I’ve written often
about the new cultural divide in Western politics. One of best chroniclers of this phenomenon is Chris Arnade
, a successful Wall Street trader turned photographer. He has a (beautiful) book out, Dignity
, which documents people left behind in modern America - a group Arnade calls the “back row kids” (a framing that reminds me of Bagehot’s “exam passers vs exam failers
” dichotomy). First Things has a great excerpt
that captures his social critique, as well as his empathy for his subjects.
Arnade emphasises two themes. First, the role of religion as a source of stability and community in his subject’s lives. And, second, the role that elite education plays as gatekeeper to the (extreme) fruits of American capitalism. Arnade sees religious belief as one of the divisions between “back row” and “front row” kids, though there is evidence
(but also counterevidence
) that in fact upper class liberals in America live highly disciplined (even conservative, ironically) lives: more marriage, more fidelity, more churchgoing.

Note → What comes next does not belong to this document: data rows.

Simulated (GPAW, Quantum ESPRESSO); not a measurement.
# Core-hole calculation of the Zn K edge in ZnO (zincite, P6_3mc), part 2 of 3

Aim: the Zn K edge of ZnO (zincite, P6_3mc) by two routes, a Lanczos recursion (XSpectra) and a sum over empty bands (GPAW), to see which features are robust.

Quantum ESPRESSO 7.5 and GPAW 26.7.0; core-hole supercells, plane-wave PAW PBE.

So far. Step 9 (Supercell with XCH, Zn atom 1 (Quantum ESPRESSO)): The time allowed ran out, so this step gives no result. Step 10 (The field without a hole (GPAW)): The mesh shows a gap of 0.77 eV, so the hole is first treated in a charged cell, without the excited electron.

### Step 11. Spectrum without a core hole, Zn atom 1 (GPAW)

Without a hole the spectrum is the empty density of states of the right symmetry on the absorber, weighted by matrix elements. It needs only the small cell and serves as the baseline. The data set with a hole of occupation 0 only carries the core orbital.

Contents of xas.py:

Arnade’s argument about education seems particularly important. Spend on education among America’s richest is skyrocketing. This superb Aeon piece on “inconspicuous consumption
” makes a similar point: the new elite is less interested in flashy consumer goods and more interested in expensively signalling (and arguably reproducing) privilege through subtler spend on schooling, healthcare and culture
. This trend has a troubling feedback loop - and Arnade is likely to become one of its most important commentators.